This week, we are set to receive tons of important inflation data. Also as we are one week out from the next Fed meeting, I expect to see some extreme volatility in large-cap tech stocks as the rollercoaster continues.

AI darling Nvidia soared to a record high last week, but the main question remains, is there a bubble? Or is there more room to rally for SPY, VOO, or Nasdaq QQQ?

These massive recent moves caught everyone by surprise, and many are still scratching their heads. Expert Michel A. Gayed has been warning that NVDA is overvalued since it was trading at $250. Now it’s nearly $1,000. The main question is whether these are bubble prices or not.

According to some analysts, the answer is no. I recently read in Bloomberg that, according to JP Morgan and Goldman Sachs’ analysts, the magnificent seven stocks (Apple, Microsoft, Google’s parent Alphabet, Amazon, Nvidia, Meta Platforms, and Tesla) are currently trading lower relative to the rest of the S&P 500 than the average of the past five years.

Yes, there is concern over the very strong performance of the Magnificent 7, but the group is currently trading less stretched than a few years ago, to their given earnings delivery. This does not mean that the group is immune to profit disappointments ahead, but in the case of general earnings disappointment, these stocks could still perform better than traditional cyclicals reliant on the economy’s strength.

However, not all Magnificent Seven are doing well. Apple shares entered a technical correction this month amid concerns about the company’s slumping iPhone sales and regulatory pressures. Tesla shares are also in a downward spiral, and it seems until China recovers, they may trade below $200 in a range between $160 to $180 per share.

So, there is more room to rally for sure, at least according to some analysts. Gold is pushing toward another record as traders are set to parse the US inflation print tomorrow. And Bitcoin continued its surge, topping $71,800.

On Sunday evening pre-market trading on some apps, the 3rd largest company just went from being down 6% to up 3% and back down 2% in 5 hours. Even as markets are closed, some 24-hour brokerage platforms are seeing massive swings in $NVDA. That’s a swing of over $300 billion in market cap on a Sunday night.

If you include the reversal of Friday’s high, that’s an 18% drawdown in less than 2 trading days. NVDA is now more volatile than most meme stocks and cryptocurrencies. This stock truly is one of a kind.

But for us active traders, day trading volatility is perfect, and it is easy to see 4-5% moves these days. Just today we had a 15% move on MARA and a 5% move on TSLA alone. Today I had a big loss on MARA and AMD but managed to catch a nice rebound trade from TSLA and NVDA. Overall, my recap was a roller coaster of ups and downs, but there is some information for you to watch and learn from it.

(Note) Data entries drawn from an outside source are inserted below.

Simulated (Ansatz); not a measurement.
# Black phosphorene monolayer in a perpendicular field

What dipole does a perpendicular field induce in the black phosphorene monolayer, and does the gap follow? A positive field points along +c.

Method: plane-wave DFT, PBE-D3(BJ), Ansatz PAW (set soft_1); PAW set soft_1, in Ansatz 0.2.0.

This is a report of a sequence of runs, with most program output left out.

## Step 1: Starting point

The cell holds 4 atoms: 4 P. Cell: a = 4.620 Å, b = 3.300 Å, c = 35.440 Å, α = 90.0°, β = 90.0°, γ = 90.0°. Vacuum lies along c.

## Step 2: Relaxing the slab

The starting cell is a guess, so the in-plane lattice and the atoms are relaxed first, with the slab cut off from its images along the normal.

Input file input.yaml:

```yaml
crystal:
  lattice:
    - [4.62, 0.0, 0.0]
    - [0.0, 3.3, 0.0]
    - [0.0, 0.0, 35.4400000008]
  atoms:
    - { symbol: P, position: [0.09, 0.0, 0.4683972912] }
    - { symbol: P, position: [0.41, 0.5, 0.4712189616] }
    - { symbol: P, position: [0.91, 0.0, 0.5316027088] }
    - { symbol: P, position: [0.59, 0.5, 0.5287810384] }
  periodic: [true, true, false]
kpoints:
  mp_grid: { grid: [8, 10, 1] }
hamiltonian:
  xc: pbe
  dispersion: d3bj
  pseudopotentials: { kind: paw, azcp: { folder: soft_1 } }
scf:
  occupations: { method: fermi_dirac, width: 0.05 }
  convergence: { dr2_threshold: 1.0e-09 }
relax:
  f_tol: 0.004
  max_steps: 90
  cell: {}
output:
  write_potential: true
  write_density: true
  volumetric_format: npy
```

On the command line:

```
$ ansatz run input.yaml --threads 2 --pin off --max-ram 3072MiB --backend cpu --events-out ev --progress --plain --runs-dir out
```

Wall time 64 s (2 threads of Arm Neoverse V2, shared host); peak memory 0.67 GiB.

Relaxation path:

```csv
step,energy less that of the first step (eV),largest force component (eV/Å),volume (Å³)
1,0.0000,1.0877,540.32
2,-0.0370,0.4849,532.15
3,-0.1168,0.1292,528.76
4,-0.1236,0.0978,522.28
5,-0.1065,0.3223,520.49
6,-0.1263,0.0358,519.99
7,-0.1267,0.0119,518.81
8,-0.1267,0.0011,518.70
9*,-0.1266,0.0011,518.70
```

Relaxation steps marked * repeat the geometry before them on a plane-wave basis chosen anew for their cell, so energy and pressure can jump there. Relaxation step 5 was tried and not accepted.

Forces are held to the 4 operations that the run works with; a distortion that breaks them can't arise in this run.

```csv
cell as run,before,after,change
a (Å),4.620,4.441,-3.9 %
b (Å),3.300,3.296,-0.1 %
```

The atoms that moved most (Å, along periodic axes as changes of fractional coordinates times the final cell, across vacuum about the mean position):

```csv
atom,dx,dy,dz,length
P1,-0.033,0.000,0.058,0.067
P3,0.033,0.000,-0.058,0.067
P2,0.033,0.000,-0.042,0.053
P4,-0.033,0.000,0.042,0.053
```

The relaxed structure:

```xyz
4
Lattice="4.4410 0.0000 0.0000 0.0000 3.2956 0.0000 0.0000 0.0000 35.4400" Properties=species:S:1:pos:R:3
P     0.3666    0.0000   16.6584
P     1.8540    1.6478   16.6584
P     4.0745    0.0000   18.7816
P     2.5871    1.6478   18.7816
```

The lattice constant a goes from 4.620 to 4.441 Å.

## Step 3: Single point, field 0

If you have any questions about the recap, let me know in the comments!

This week’s presentations are important. Tonight is the onboarding class for all new traders by Carlos. For Tuesday, Thor´s webinar is about the fundamental concepts of trade evaluation for trading success. And on Wednesday, we have Jared Tendler, one of my favorite coaches, to present for our Psychology Wednesday webinars.

For the full list of our webinars, please check out this page.

I will be traveling to Europe this Wednesday and won’t be trading for 5 days. Lenny, one of our best traders in Peak Capital Trading, is trading the Open with Brian. He has been a great trader and has a great course on 5-minute Opening Break Out. The top trader at PCT, who will win the $10,000 PCT trading challenge, actually worked with Lenny.

So, you are in for a treat trading with Lenny at the Open, and I hope you enjoy it.

I will be in the Alps skiing for one week, but I hope to get into the trading room and make some scalps!